Korea is set to invest 43 billion won ($38.4 million) in a bid to double the energy density of lithium-ion batteries for the electric vehicle market by 2020, according to reports.
Developers plan to produce a 300Wh/kg battery, news outlet Korea Joongang Daily reported the country’s Ministry of Trade, Industry and Energy as saying.
The government will provide 27 billion won ($24.4)million and the public sector will invest another 16 billion won ($14million) for the project.
Korea currently makes a battery of 150Wh/kg, but the government wants to exceed 250Wh/kg set by neighboring Japan and China, the report added.
The government plans to spend four billion won ($3.6million) this year alone and another 5.6 billion ($5million) won next year.

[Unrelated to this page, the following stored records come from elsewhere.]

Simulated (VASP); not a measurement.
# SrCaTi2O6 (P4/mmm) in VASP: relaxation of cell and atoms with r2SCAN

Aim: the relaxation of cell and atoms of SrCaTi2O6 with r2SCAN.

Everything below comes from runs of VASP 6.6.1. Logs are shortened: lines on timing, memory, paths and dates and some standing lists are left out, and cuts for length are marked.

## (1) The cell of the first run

Chung Man-Ki, vice minister of the Trade Ministry, made the announcement at a meeting with Korea’s business leaders, including representatives from LG Chem and Hyundai Motor on Wednesday, Korea Joongang Daily said.
“The battery project will allow Korea to maintain an advantageous position in the global market,” said Man-Ki.
“Rechargeable batteries are closely related to electric vehicles and the government hopes that cooperation between the manufacturers of the two products to create a great synergy effect in the future.”
“We will be able to enjoy driving electric cars for 400 kilometers without having to worry about recharging by 2020 and the government expects our exports of rechargeable batteries will grow from $500 million to $3.7 billion once the project is done,” said an official at the Trade Ministry.
A total of 27 public and private institutions and businesses, including LG Chem and Hyundai Motor, and 230 researchers will be involved in the project, the Trade Ministry said.